The advance estimate for GDP for Q2 came in at -1.0% which isn’t too bad. I’m sure the press will spin this as showing the recession is close to ending, but there are a few caveats. This post at Naked Capitalism and The Big Picture offer words of wisdom, caution and optimism. This is what jumped out at me:
GDP is highly prone to revisions. This is just the advance estimate and may change +/- 2.0% over the next few months. Even then we’re not out of the woods. As Ed Harrison noted, Q1 was revised to -6.4% from -5.5% respectively. So even though Q2 beat the consensus of -1.5%, overall we are in worse shape than anticipated. Moreover, Q1-Q3 2008 were revised from 0.9% to -0.7%, 2.8% to 1.5% and -0.3% to -2.7% respectively. These are massive downwards revisions and total a bit over 1.0% more contraction than previously believed [although they said there was more growth before then so overall everything evens out].
In any case, how the economy “felt” and the numbers now line up more accurately.
Also, GDP is highly influenced by the GDP deflator estimate, which subtracts from GDP when positive and adds to it when negative (which I’m not sure it’s been negative since the Great Depression). The GDP deflator is NOT the same as the CPI (measure of consumer prices), it is a weird measure of domestic inflation, with import inflation having a negative effect on it. This means that when imports rise a lot in price very quickly (cough oil) then it perversely raises the GDP. The effect of the oil price hikes don’t revert until it makes its way through the domestic product chain, so what has been happening is that we’ll see a massive addition or subtraction to the GDP due to oil one quarter, and then have it reversed the next. I’ve read many macroeconomists trying to justify this behavior, but I still don’t buy the justification.
Anyway, as Barry Ritholtz points out, the GDP deflator was only 0.2% instead of 1.0% (most likely due to the massive increase in oil prices) and so the Q2 GDP probably “felt” closer to 1.8%, and will be reflected as much when the Q3 GDP deflator comes out.
Lastly, GDP doesn’t pay attention to government debt and as such the government can spike it as much as they want. Q2 saw an 11% increase in government contribution, and since the government makes up a bit over 40% of total GDP, this means that it added somewhere between 3.5% and 4.0% to the GDP calculation! In fact, it’s not a stretch to say that the GDP for Q2 was nearly as bad as Q1 and Q4 2008, but it’s just the stimulus measures that are masking it! Edit: sorry it was 1.1% read update #2. I would say that the primary difference was the smaller decrease in investment, although there was a sizable contribution from the government as well.

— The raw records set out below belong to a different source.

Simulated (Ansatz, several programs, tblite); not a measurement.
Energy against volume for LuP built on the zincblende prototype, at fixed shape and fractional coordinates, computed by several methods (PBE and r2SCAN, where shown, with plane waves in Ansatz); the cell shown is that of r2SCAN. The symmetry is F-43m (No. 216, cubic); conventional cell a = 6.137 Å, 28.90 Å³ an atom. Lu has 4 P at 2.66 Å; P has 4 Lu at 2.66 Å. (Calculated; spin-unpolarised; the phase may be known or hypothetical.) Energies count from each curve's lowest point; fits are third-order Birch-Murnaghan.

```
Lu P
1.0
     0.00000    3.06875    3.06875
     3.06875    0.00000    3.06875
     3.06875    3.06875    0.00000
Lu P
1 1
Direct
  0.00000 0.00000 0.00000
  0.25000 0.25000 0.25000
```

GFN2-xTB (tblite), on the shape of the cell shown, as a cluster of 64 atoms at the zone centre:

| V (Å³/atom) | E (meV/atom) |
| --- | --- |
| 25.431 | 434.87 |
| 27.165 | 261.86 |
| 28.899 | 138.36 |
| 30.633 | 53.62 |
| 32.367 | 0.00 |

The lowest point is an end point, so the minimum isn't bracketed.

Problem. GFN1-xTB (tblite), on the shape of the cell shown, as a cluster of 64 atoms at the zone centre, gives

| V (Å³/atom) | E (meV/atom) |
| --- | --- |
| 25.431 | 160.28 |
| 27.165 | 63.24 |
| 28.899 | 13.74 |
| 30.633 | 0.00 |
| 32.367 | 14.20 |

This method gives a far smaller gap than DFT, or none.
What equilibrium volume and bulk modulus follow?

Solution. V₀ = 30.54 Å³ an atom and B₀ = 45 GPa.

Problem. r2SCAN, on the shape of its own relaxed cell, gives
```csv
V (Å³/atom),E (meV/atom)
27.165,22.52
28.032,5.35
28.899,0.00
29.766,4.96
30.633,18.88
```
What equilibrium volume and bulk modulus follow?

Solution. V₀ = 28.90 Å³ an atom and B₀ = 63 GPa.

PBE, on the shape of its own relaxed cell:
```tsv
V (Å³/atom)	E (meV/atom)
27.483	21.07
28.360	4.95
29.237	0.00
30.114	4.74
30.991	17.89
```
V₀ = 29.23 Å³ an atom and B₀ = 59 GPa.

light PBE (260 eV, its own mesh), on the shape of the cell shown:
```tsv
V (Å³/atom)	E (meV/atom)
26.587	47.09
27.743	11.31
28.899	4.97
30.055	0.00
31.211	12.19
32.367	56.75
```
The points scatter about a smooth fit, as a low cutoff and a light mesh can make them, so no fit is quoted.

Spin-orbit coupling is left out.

The media is not going to tell you that.
If the stimulus was spent wisely then that money will filter into the economy, stop job losses and we will eventually reap the rewards. If not, then when the stimulus is cut off then GDP will plunge immensely.
Ed Harrison says he expects the recession to end in the latter half of the year, but he didn’t expound on that much. Before he has said (along with Nouriel Roubini and several other people that called the crisis) that he expected private industry to merely stabilize and the increase in government spending will bring us to a positive number…which then could turn negative at a later date.
Summary:
Well I guess this ended not really being a “quick” word, but I hope it explains why it requires a lot of effort to read the GDP number and determine how it relates to the real economy.
For the real (every man on the street) economy measures, I’d pay attention to unemployment (specifically weekly initial claims falling below 200-300k will signal a significant improvement, right now it’s nearly at 600k), consumer spending, and inventory restocking. If those don’t improve, then the headline number is meaningless, and if they do for a couple of quarters then we can proclaim the government response a success.
Update: Barry has another post up showing another important aspect. Exports are contracting quickly, but our imports are contracting even more. The way GDP is calculated that *adds* to the GDP (for the same reason that import price rises subtract from the GDP deflator) which is um, stupid.
This current recession must be seen in the global context, especially because of the massive interconnectedness of the system, and so looking at the GDP of any one country doesn’t give a good understanding. Michael Pettis is the go to guy for matters relating to China, and he has shown that China is really putting the hurt on other emerging markets through massive subsidies even though doing so will have severe negative effects (here and here). This is why Japan, Korea, SE Asia and Eastern Europe (with Germany on the edge) are contracting at Depression rates, which in turn is threatening the global financial system and why Bernanke recently admitted that this may be worse than the Great Depression overall, a statement backed up by statistics.
Update #2: I knew my government contribution didn’t seem to make total sense. That’s because I forgot about the other factors not related to spending.
Here are the contributions to the GDP over the last three quarters from the source:
Q4/Q1/Q2
Personal Consumption -2.15 .44 -.88
Services .26 -.13 .04
Investment -3.91 -8.98 -2.64
Net Import/Export .45 2.64 1.38
Government .24 -.52 1.12
In other words, people spent less, but investment stabilized, while the government had a large swing in its contribution.